Types of databases
James D. Anderson and José Pérez-Carballo “Information Retrieval Design”:
Databases (along with the systems for access that accompany those in electronic form) can be categorized in many ways: by mission or purpose (such as MIS: management information systems), by subject areas (such as GIS: geographical information systems), by models of organization (such as relational, hypertext, object-oriented, flat-file), or by phenomena represented by data (such as real, concrete entities (things, objects!) and events versus messages about entities and events, including abstract and imaginary entities and events). This book focuses on databases designed for the purpose of facilitating discovery and retrieval of messages of all types, so our databases are called “information retrieval databases” or, for short, “IR databases.” Their purpose is information retrieval. The primary data in such databases describe messages rather than concrete entities and events.
Varieties of IR databases
“Database” is a convenient word for the enormous variety of IR tools that librarians, indexers, abstracters, and information specialists of various sorts have developed over the years — indexes, indexing and abstracting services, bibliographies, catalogs, gazetteers, dictionaries, concordances, directories, encyclopedias, handbooks. All of these are organized collections of data designed for retrieval, so all can be legitimately called IR databases.
Two Types of Databases
Databases for concrete entities and events versus IR databases
Databases can be categorized in many ways — by data models, by purpose, by subject area, and by the kinds of phenomena represented. It is this last categorization that is central to this book. With respect to the primary phenomena represented, databases can be divided into two types: (1) concrete entity and event databases, and (2) IR databases. By far the most common in everyday life are type-1 databases — concrete entity and event databases. These databases are designed to provide information about concrete entities (things, objects) and concrete events (transactions, operations, processes). Bank databases and airline databases were cited as examples in section 1.3. Another example of concrete entity and event databases are university databases, containing as they do information about every student, course, course offering, instructor, classroom, grade, tuition payment — all concrete entities and real events. In contrast, IR databases focus on messages, and these messages frequently relate to phenomena that are abstract, vague, emotional, and imaginary — anything but concrete!

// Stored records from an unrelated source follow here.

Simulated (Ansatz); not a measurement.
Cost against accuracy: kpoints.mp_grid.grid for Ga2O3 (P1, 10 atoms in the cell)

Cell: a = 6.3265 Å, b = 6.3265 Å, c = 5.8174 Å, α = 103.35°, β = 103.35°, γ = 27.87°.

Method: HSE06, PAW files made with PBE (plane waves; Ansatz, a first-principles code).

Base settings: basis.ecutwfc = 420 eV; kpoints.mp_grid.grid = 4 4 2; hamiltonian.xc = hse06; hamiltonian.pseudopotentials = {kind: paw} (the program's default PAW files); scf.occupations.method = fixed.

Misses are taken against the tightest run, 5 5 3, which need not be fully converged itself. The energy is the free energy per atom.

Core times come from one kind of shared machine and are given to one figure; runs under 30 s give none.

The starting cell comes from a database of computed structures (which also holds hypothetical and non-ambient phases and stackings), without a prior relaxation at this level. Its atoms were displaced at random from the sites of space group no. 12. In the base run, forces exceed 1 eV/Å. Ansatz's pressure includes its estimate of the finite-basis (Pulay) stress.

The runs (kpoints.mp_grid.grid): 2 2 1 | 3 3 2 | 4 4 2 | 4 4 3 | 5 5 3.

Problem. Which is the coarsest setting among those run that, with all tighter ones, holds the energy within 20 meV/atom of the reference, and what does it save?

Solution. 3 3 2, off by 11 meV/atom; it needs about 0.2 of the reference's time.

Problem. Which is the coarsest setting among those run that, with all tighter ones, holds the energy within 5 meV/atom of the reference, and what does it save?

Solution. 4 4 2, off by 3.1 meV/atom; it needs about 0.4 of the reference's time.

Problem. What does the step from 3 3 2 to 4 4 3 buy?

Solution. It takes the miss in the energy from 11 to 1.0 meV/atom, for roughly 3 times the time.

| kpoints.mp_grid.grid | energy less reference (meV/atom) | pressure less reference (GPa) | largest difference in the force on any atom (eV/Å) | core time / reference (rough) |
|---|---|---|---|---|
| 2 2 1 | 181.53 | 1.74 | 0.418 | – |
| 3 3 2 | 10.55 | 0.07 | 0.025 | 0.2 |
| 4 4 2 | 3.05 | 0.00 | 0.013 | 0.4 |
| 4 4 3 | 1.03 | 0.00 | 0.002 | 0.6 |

Concrete entity and event databases
Concrete entity and event databases are designed around the attributes and relationships among concrete entities and events. For example, students take courses, get grades, and pay tuition. Instructors teach courses and get paid a certain amount every so often. In contrast, most IR databases do not attempt to define possible relations in advance. There are just too many potential relationships among concepts represented in messages and texts, and some of these relationships are only discovered later through subsequent use and analysis.
For information about the category of concrete entity and event databases, the reader should acquire a good book on database management systems (DBMS). Most books using that term are talking about concrete entity and event databases. Management information systems (MIS) also consist largely of concrete entity and event databases, although MIS people are paying more and more attention to IR databases.